Such later sayings as the following are the natural corollaries of the subject :--"Whoso keepeth the law is a wise son: but... he that turneth away his ear from hearing the law, even his prayer shall be abomination" (Prov. 28:7, 9); "He that keepeth the law, happy is he" (29:18); "As the fire devoureth the stubble, and the flame consumeth the chaff, so their root shall be as rottenness, and their blossom shall go up as dust: because they have cast away the law of the Lord of hosts, and despised the word of the Holy One of Israel" (Isa. 5:24). "The earth is defiled under the inhabitants thereof; because they have transgressed the laws, changed the ordinance, broken the everlasting covenant" (24:5).

AIMS AND SHADOWS

These things concern the law as a rule of action during the present mortal life. But we learn from apostolic teaching that there was (1) a deeper meaning, and (2) a more far-reaching aim. The deeper meaning is briefly expressed in the statement of Paul, that "the law was a shadow of good things to come". The more far-reaching aim is revealed in the declaration that "the law entered that the offence might abound ", and "that every mouth may be stopped, and all the world become guilty before God" (Rom. 5:20; 3:19)--statements that are unintelligible until we discover that the object was to make man feel his native powerlessness, and that he might be placed in a position in which salvation should be a gift by favour of God on the condition of faith leading to obedience.

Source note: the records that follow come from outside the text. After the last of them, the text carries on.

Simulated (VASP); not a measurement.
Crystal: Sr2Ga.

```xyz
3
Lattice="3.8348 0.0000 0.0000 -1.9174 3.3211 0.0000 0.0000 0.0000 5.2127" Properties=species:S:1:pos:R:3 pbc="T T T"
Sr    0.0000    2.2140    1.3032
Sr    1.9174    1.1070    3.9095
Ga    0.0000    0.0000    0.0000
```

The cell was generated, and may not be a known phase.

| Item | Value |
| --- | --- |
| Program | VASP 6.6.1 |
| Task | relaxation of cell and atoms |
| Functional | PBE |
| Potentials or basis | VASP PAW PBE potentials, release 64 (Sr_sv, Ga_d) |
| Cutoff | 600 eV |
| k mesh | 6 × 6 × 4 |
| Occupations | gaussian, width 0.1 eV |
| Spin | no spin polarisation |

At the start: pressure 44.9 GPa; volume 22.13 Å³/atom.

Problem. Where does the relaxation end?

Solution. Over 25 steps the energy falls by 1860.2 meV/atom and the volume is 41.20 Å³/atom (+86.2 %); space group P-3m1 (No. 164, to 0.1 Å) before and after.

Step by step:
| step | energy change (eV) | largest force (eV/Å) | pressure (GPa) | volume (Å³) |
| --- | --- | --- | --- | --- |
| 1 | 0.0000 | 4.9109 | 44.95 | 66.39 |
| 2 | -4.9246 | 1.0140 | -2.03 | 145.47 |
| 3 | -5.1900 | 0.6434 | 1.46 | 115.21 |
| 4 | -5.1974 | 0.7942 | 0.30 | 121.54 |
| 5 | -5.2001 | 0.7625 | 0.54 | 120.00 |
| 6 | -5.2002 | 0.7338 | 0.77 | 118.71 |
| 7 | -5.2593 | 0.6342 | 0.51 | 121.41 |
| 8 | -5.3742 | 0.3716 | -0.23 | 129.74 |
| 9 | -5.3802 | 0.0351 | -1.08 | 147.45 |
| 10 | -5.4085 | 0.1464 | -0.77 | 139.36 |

We look at these two points a little more closely before passing on to the study of the law in its details. Their separation will simplify and help the study. We find that the "shadow" feature of the law had two aspects: first, the figurative exemplification of the actual situation of things between God and man--as when Paul alleges that the tabernacle was "a figure for the time then present", and explains the solitary entrance of the high priest once a year into the holiest of all with the blood of animals to be a signification by the Holy Spirit "that the way into the holiest of all was not yet made manifest while as the first tabernacle was yet standing" (Heb. 9:9, 8). And second, the foreshadowing, or showing beforehand in an enigmatical manner, the purpose of God as to the method by which He would open the way for free communion with Himself on the part of sinful man. This second aspect of the matter is plainly affirmed in the statement that "the law was a shadow of good things to come": that the law was "the form of knowledge and of the truth" (Rom. 2:20), and that the body (or substance) of the law-shadows "is of Christ" (Col. 2:17); further, that the promulgated righteousness of God by faith in Christ without the law was "witnessed by the law" (Rom. 3:21). This view of the matter enables us to understand how Christ could say that he had come to fulfil "the law and the prophets", and that "till heaven and earth pass, one jot or one tittle shall in no wise pass from the law, till all be fulfilled" (Matt. 5:17, 18).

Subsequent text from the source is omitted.